Andrew Sangster (1868-1936): Superintendant of the Canadian Ingersoll Rand in Sherbrooke

By Gérard Coté (Lennoxville-Ascot Historical and Museum Society) and Jean-Marie Dubois (Université de Sherbrooke)
Andrew Sangster (1868-1936): Superintendant of the Canadian Ingersoll Rand in Sherbrooke

Sherbrooke’s Andrew-Sangster Park, established in 1941, was named in memeory of a Scottish immigrant who made a name for himself in heavy industry, land development and in the social sphere of the city.

Andrew Sangster was born in Sherbrooke on February 8, 1868. He was the son of Isabella Michie (1837-1932), from Aberdeenshire, and of James Sangster (1836-1920), from Fintray in Scotland. They had settled in Sherbrooke in 1867 when James had likely been recruited by the management of the textile mill of Andrew Paton, who himself came from Torbrex, Scotland. Andrew Sangster studied in Sherbrooke and in Almonte, Ontario, where his parents had lived from 1877 to 1881. In 1882, he became a weaver in the Paton mill and three years later, in 1885, he was a mechanic at the Jenckes Machine Company. He then worked for a year in Philadelphia, at the William Sellers & Bement Mines. He returned to Sherbrooke in 1890 as a mechanic at the Edison Electric Company. That same year, then 22 years old, he got the position as superintendant of the Canadian Rand Drill Company, a position he held until he retired in 1932. In 1898, he married Emma Maude Giff (1879-1966) at Sherbrooke’s Plymouth Congregational Church,. They had four children: Russell (1899-1901), Dorothy (1902-1966), Muriel (1904-19??) and Gordon (1910-1977).

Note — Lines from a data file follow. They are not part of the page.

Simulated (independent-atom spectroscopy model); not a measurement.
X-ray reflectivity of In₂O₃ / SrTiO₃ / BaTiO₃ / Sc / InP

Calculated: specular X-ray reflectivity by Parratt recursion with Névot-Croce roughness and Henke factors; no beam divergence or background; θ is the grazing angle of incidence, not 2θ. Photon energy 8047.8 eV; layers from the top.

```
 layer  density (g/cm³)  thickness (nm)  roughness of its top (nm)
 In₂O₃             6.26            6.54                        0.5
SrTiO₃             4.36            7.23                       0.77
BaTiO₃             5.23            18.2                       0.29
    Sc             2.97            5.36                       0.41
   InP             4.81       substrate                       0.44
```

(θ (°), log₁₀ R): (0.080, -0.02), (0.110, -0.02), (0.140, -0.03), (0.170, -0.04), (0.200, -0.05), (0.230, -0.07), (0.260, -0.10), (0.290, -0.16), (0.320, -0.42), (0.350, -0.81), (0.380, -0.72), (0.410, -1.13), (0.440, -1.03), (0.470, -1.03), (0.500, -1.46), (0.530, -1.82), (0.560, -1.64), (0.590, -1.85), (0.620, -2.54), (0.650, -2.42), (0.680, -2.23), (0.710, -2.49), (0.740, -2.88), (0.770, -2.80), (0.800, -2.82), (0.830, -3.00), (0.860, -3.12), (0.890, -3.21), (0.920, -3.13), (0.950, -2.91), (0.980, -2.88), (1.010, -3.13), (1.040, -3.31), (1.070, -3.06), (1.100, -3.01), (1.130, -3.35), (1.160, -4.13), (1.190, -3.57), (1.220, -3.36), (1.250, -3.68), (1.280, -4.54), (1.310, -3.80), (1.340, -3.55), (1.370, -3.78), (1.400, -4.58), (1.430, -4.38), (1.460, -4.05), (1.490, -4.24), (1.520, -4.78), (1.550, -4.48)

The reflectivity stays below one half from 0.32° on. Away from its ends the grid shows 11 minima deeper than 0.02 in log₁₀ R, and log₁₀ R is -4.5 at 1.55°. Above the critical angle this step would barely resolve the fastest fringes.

In 1906, Sangster bought the Fairmount Farm from the Greenshield family. The land extended between today’s Kingston and Kitchener Streets, the Magog River and the old municipal drinking water reservoir, near the park now named after Andrew Sangster. In 1908, he began dividing the northern part of his farm into lots, under the name Fairmount Lots. He intended, among other things, to provide land for the workers of the industrial zone along the nearby Canadian Pacific tracks. The first to occupy them were the workers of the Canadian Rand Drill Company. Land development increased along with the building, in 1919-1920, of the Canadian Connecticut Cotton Mills (which would become the Dominion Textile in 1928). This was on land sold by Sangster. The Sangster home stood at the corner of Galt Ouest and Fairmount streets of today (It now has civic number 1060, Galt Ouest).